Yep... great “Christian” entertainment for the whole family...
from the same article above about the Narnia movie:
The triumph of Adamson's Narnia is that it vividly depicts all those creatures -- and Lewis' "Ogres with monstrous teeth, and wolves, and
bull-headed men" -- without allowing them to swamp his themes of forgiveness and sacrifice.
Bull headed men....hmmmm. sounds like the mythical minotaur. From another website. (warning!!! if you click on the link, there is subject matter that may be offensive):
We recall, too, a goodly number of other instances of bestial intercourse related by the historians and mythologists: Among them,
the mating of Aristo Ephesius with a she-ass, Semiramis, legendary foundress of Babylon, with a stallion, and Fulvius with a mare. From the union of Pasiphae and the bull was born the Minotaur, and the mythologists credited other bestial unions with bringing them into the
world. Satyrs, centaur's, and other strange and monstrous creatures. {5} Robert Burton (*Anatomy of Melancholy*) adds to the list Sphynxes, saying that "not only men go with goats, swine and horse's, but women are inflamed with mad passions for beasts, whence Minotaurs, centaur's, Silvanuses, Sphynxes, etc. . . ." (Of both mythological bestiality and the resulting monstrous issues I will have considerably more to say in another place.)
After consideration, I think that I will not post the link. It must have taken a whole lot of "Turkish delight" to come up with this stuff. I wonder what the Christian community is smoking that is promoting this.

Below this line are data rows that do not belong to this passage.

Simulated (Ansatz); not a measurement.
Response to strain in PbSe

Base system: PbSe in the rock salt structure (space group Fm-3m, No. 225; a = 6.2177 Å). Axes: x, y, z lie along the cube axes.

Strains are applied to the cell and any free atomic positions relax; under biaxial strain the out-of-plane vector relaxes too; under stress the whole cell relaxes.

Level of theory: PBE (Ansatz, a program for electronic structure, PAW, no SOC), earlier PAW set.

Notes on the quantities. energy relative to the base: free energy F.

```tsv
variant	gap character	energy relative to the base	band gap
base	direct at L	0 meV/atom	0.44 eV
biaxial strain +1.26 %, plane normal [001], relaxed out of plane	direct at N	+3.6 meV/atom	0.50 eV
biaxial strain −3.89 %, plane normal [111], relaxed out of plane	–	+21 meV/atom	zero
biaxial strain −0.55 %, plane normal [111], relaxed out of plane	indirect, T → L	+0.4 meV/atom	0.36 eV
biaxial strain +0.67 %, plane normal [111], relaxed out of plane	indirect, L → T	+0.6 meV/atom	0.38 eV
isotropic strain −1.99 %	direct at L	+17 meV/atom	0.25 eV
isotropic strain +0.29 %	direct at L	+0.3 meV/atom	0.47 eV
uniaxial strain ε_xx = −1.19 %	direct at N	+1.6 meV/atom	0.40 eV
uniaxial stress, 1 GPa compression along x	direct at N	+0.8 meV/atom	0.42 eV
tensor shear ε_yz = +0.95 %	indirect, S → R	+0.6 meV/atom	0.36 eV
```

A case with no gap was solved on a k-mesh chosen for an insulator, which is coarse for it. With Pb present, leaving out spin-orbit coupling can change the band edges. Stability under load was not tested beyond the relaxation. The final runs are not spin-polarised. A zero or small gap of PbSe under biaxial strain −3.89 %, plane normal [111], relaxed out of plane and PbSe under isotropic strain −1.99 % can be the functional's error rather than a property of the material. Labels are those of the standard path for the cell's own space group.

Let's go to the dictionary once again:
The New Dictionary of Cultural Literacy, Third Edition. 2002.
Minotaur
(MIN-uh-tawr) In classical mythology, a monster,
half man and half bull. The Minotaur was born to the queen of Crete, Pasiphaë, after she mated with a sacred bull. The king Minos, to hide his shame, had Daedalus construct the Labyrinth in which to hide the monster. Minos then forced the Athenians to send as tribute fourteen of their young people, seven men and seven women, to be locked in the Labyrinth for the Minotaur to eat. To stop the slaughter, the hero Theseus volunteered to enter the Labyrinth and fight the Minotaur. On the instructions of the king’s daughter, Theseus brought in a ball of thread, which he unwound as he went through. He found the Minotaur, killed it, and then used the thread to find his way out of the maze. 1
The New Dictionary of Cultural Literacy, Third Edition. Edited by E.D. Hirsch, Jr., Joseph F. Kett, and James Trefil. Copyright © 2002 by Houghton Mifflin Company. Published by Houghton Mifflin Company. All rights reserved.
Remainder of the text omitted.